So far, there are twenty sites, and counting. And what’s noteworthy is that there is no central organizing body, and no tickets. You pay for your transportation to and from the gathering, and your meals. It’s an idea, a format and coordination by Facebook and a Google group. That’s all.

Mi okazos la Paralelan Universon ĉi tie.

Let this be an inspiration for other groups who could benefit by low-effort, low-cost ad-hoc gatherings.

An unlikely word about convention economy

The World Congress of Esperanto (Universala Kongreso, or UK) started its meeting this evening in Lille, France.

I’m not there; perhaps next year in Slovakia. But to mark the occasion, I looked up the official World Esperanto Association (Universala Esperanto-Asocio, or UEA) and found this page, incongruously written in English, and thus the title of this blog post. It’s meant to explain the UK to “partners” presumably to include local government and tourism authorities, who are more likely to read English than Esperanto.

Now, I’ve found Esperantists to be thrifty in their arrangements, and this passage sums up the reasoning in a dignifed way:

As a non-profit NGO, UEA is a very budget-conscious organization and so is the Congress of the Association. This congress has many special charms, but sober treatment of the financial matter is required. The delegates pay expenses from their own funds and usually are price conscious. Many of the delegates come from developing countries, and there are significant proportions of retired people and students among the participants. This is a people’s congress for ordinary people, not an elaborate meeting of executives financed by corporate funds.

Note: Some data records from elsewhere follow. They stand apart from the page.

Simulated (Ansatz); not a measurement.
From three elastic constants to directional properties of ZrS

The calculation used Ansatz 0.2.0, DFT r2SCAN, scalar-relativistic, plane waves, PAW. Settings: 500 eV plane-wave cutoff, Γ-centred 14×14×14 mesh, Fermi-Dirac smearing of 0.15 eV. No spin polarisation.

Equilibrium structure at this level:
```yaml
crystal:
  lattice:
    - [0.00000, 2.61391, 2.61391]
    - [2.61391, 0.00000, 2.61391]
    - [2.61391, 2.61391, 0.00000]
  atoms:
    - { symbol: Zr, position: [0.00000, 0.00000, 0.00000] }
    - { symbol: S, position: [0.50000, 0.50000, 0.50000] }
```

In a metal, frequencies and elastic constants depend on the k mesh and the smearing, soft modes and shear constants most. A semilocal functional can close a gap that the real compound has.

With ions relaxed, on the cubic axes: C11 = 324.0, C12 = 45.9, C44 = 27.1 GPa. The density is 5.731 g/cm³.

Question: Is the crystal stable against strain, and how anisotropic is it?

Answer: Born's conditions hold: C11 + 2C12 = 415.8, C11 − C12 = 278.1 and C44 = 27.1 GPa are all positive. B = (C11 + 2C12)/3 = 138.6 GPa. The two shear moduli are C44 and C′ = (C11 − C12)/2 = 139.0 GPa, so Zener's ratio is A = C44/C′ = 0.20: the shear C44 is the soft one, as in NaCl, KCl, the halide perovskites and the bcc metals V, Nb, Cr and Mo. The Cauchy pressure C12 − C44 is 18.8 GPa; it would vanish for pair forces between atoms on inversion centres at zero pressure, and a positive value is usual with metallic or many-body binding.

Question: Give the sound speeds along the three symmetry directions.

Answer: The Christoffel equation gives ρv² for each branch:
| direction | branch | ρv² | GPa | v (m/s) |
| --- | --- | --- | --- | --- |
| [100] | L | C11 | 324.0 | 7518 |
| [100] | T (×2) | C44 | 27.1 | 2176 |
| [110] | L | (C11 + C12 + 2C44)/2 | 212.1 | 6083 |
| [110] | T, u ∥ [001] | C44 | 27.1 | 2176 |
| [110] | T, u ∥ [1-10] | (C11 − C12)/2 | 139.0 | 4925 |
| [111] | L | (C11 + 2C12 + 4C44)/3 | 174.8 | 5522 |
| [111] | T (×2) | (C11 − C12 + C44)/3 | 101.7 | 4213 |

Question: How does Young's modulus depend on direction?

I think you could say much the same about General Assemblies. Ours, and from the #CampbellCon plaints, others, too. Just because you’re clergy doesn’t mean that our basic meetings are affordable, or paid from expense accounts.

In case you wonder about the costs of going to the UK, see this registration cost page. Early registration for a typical member from a rich country is 180 euros; a member with a disability from a poor country would pay 60 euros; and a person under 21 would pay nothing. For some hotel options, see the Dua Bulteno (Second Bulletin; the First is the invitation with registration info) with lodging info, from page 9, including student accomodation, much like the Unitarian Universalist use of college dorms. Or here. I also like the meal ticket (see page 12), for example six dinners — two courses, cheese, dessert and tap water for 54 euros, but this may be an opportunity of meeting in a French college town. (Another Esperantist custom — the amasloĝejo; “mass-dwelling” — is often only BYO sleeping bag crash space; a hard sell for most people. But the Lille local committee did try to find a place, without success. I did have an attendee crash on my apartment floor the one year I lived in a GA town.)

You may also note excursions (from page 13) and a banquet that show that some Esperantists have the means and will to spend more.

And you may also note that the flight from North America would double all of these costs. But there’s something to learn here if we try.

Harder to return to blogging

I’ve only written one blog post since before General Assembly, and is was of a “what do you think” format. It’s been for a number of reasons:

  1. There’s been lots of work at work, and sometimes writing this blog seems like added work.
  2. This is my family’s season for birthday and anniversary celebrations, plus a family wedding this year. That’s more fun that blogging.
  3. Selection_153I’ve spent the last month “conquering” (their term) the Duolingo Esperanto course. Mi skribas kaj legas Esperante pli bona ol unu monato antaŭ, and the gamified process was quite fun and rewarding. I even got a certificate.
  4. I didn’t have much to add to the discussion of the vital issues of the day, except that, at some points, I thought that writers were lost in delusional or self-serving arguments. And I decided to keep my own counsel.
  5. Oh, and I think that Unitarian Universalism has a grim future — as bad or worse as the mainline — and that forward progress is likely to look like a salvage and reconstruction exercise.

So it’s a bit hard to get back into blogging.

I wish Unitarian Universalism was a game!

One set of people suggests liberal religion, and Unitarian Universalism particularly, is easy, insincere and a mental or spiritual plaything because of its inherent looseness and high regard for personal autonomy.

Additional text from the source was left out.